The first argument to lm() is the formula for our equation: mpg ~ wt We want to model mpg as a function of wt.
The second argument to lm() is the data frame, mtcars.
# the first argument is the formula
# lm() takes a data frame as input
model_mpg_wt <- lm(mpg ~ wt, data = mtcars)
mpg_wt_summary <- summary(model_mpg_wt)
mpg_wt_summary
##
## Call:
## lm(formula = mpg ~ wt, data = mtcars)
##
## Residuals:
## Min 1Q Median 3Q Max
## -4.5432 -2.3647 -0.1252 1.4096 6.8727
##
## Coefficients:
## Estimate Std. Error t value Pr(>|t|)
## (Intercept) 37.2851 1.8776 19.858 < 2e-16 ***
## wt -5.3445 0.5591 -9.559 1.29e-10 ***
## ---
## Signif. codes: 0 '***' 0.001 '**' 0.01 '*' 0.05 '.' 0.1 ' ' 1
##
## Residual standard error: 3.046 on 30 degrees of freedom
## Multiple R-squared: 0.7528, Adjusted R-squared: 0.7446
## F-statistic: 91.38 on 1 and 30 DF, p-value: 1.294e-10
lm()the p-value, which tells us how statistically significant our model is, and
the slope, which tells us the degree and direction of dependence: Does the dependent variable increase or decrease with the independent variable.

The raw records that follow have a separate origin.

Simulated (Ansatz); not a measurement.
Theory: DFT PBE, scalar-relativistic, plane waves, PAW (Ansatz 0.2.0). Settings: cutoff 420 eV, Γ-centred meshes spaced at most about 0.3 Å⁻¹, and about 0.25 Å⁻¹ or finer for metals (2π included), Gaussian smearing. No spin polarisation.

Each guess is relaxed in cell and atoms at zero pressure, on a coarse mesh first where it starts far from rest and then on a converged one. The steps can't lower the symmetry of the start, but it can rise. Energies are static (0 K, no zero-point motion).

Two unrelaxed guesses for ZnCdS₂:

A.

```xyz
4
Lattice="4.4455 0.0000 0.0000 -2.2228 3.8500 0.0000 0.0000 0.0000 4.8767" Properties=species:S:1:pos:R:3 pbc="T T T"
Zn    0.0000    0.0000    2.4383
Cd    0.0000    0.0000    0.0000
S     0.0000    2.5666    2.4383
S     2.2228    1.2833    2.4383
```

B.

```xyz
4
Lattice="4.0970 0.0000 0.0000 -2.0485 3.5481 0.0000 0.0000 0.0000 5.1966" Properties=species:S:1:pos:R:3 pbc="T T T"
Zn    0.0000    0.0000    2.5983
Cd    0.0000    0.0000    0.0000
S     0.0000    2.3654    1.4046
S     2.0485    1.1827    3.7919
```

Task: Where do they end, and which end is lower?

Here is how we interpret the linear regression results for our example:
The coefficient for wt (weight) is -5.34447, which means that mpg decreases as wt increases in the ratio of 5.34 mpg per 1000 lbs.
The p-value is less than 0.05, indicating that the relationship between wt and mpg is statistically significant.
The R-squared value is 0.7528, which means that 75% of the variation in mpg is explained by wt.
The correlation coefficient is the square root of 0.7528 (multiple R-squared) = 0.868. But this misses the direction.
# Calculate the correlation between mpg and wt
cor(mtcars$mpg,mtcars$wt)
## [1] -0.8676594
This is the same value, and the minus sign indicates that the correlation is inverse.
Aside: A p-value of 0.01 means that, on average, we will a similar result in 100% x (0.01) = 1% of random cases.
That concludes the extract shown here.